The BBC has a fine article on how science has helped beer in recent years, much of it focusing on one of my personal favourites, Guinness.
Part of the message is that beermakers seek consistency and go to great lengths to make sure a Guinness is a Guinness is a … you get it, the same beer the world over, year in, year out.
I like that. But while consistency in beer is a good thing, albeit with a lot of diversity and three cheers for the new microbrewery boom, the thing I love about wine is just the opposite.
Fine wines should certainly have some consistency, reflecting the personality and craftsmanship of the winemaker, but they should also vary from one year to the next, reflecting nature’s stamp on a year.
Beers remind us of a taste, and they let us off easily – no need to remember what the last Guinness tasted like because this one is the same, and so is the next.
Good wines make us work a little harder. Do you remember the hail storms of summer 2013 that plowed through part of canton Vaud? Do you know that despite a dramatic drop in grapes harvested, it was a good year because the yield was low (concentrated grapes) and autumn weather was fine? And that some wineries had to take dramatic steps to ensure they could stay afloat financially.

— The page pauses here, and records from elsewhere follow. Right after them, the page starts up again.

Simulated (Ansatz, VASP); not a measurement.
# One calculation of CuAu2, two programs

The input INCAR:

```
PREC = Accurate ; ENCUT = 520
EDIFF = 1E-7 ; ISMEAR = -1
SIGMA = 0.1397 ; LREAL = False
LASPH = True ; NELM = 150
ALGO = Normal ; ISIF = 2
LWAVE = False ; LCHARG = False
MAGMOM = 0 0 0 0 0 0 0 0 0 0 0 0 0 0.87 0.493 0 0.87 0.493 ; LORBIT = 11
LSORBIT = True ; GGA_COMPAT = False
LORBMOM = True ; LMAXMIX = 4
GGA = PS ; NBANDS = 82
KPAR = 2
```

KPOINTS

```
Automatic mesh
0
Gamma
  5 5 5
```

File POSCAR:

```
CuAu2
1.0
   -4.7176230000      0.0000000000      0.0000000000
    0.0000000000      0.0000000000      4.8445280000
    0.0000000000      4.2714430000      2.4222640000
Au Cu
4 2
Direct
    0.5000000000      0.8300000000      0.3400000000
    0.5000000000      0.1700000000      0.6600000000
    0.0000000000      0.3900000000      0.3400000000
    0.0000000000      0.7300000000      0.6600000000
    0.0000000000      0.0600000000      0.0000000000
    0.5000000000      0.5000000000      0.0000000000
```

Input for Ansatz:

Even if you’re not enough of a devotee to care about vintages you can appreciate that a bottle of Sauvignon Blanc from Philippe Bovet in Givrins or a Gamay from the Frères Dutruy in Founex, for example, or a Chasselas from Domaine Delharpe in Bursins, is a treasure because there will never be another one quite like it, past or future.
It’s like having another good friend at the table, who isn’t entirely the same person he was last week, and you know he’ll have changed again, a bit, next year.
Friendship is a fluid relationship, just like the one we have with wines we love.